Honestly, I’m surprised I’m the one doing a review for this book, mostly because it screams “Caitlin”. I mean, it’s fantasy — not high fantasy, but there is a fictional world involved. It just happens to be attached to our historical world. And there’s also magic and dragons and a very strong and opinionated heroine. So I find myself wondering first, why she hasn’t read it yet, and second, why you haven’t read it yet either.
Because you should.
…Have I mentioned there are dragons?
Wilde Island is in an uproar after the recent death of its king. The uneasy pact between dragons, fairies, and humans is fraying, and a bloodthirsty witch hunter with a hidden agenda whips villages into frenzies with wild accusations. Tess, a blacksmith’s daughter from a tiny hamlet near the mysterious Dragonswood, finds herself caught in the crosshairs of fate when she is accused of witchery and has to flee for her life along with her two best friends.

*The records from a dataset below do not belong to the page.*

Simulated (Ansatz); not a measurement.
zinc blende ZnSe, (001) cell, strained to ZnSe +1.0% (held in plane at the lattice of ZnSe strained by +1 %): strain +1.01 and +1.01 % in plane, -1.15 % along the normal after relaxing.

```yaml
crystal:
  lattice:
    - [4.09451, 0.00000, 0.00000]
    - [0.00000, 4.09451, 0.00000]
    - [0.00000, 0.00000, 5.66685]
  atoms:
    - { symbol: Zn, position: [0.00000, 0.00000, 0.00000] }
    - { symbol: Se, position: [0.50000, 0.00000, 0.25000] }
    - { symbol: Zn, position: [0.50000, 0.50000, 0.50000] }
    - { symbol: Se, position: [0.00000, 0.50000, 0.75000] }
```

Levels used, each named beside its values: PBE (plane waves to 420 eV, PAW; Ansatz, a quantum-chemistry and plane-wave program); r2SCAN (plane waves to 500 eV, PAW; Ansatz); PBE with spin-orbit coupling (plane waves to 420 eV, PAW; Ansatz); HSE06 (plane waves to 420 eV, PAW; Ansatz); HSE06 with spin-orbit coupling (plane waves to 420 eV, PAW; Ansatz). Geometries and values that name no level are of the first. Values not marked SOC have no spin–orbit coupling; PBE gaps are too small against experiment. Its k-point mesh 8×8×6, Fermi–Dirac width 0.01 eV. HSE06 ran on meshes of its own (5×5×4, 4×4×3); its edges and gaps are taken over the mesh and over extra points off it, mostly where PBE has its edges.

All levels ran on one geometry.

Not even Tess’s power to see the future can help the girls as they set off on their desperate journey, but she keeps having visions of a man wielding a sword. And when she finally meets him, Tess has no idea how to handle the magnetic attraction she feels for him, or the elusive call she hears from the heart of the Dragonswood.
In this epic romance, an ancient prophecy comes true in a way neither dragon, fairy, nor human would have predicted.
First off, you should know, this book is a standalone. Yes! A standalone! With a conclusion and a brief glimpse into the future and the only waiting you have to deal with is the amount of time it takes you to get to the last page. Standalones make me happy. Don’t get me wrong; I love the series books too, but sometimes you want to sit down to read a book and then when it ends, you can think back on it fondly without stressing about what’s going to happen next. You can have that peace of mind with Dragonswood.
Second, the dragons and the fae! Real, fire-breathing, ‘they will kill you if you offend them’ dragons. I loved the dragon parts. Also quite liked the fae parts, as short as they were. Janet portrays the fae the way I’ve always imagined them. They are not to be trifled with and if you get too caught up in them, they’ll steal your life away. Also, never eat or drink anything they offer you. That’s fae-relations 101 right there.
Third, Tess is awesome. The life she had to lead before being accused of witchcraft, the things she does for her friends, the way she stands for them, wary and ready to attack at the first sign of trouble — the girl’s a badass. She’s not afraid to cut you if you deserve it. She’s also not afraid to give her direct and honest opinion to anyone who asks, in an age where obedience in women was expected and if not given, beaten out of them. When she meets ‘the man wielding the sword’, things start to change for her, but she never completely loses her guard or her edge. You forget that she’s just a girl, only 17 years old, and has never been on her own before. She’s making most of this up on the fly. There were times I worried about her, about who she could trust, and what she was doing, but she’s a survivor. She’s a great heroine.
Now I know I was all about the standalone aspect of this book earlier, but I’d love it if Janet carried on in this world, maybe following someone else’s adventure. Say, a second generation book? I don’t often ask for those. I even quit some series when it starts second generation because I just don’t care to continue on when it comes to some people’s kids, so you know it’s a big deal when I do ask for it. There’s a reason for it, though, and I really want to see what comes of that.
Overall, the fantasy and history in this book combine to create a wondrous tale of a girl who finds out she’s more than she thought and her journey to becoming exactly who she needs to be. It reminded me of Anne McCaffrey’s early work, especially when you factor in the dragons. (And if you haven’t read Anne McCaffrey, we can’t be friends until you do. Sorry.)
By the way, DON’T READ THE GOODREADS SUMMARY. It basically spoils everything. Seriously, it’s so much better if you aren’t spoiled going into the book.
Dragonswood is currently out in bookstores, online, or at your local and wonderful library.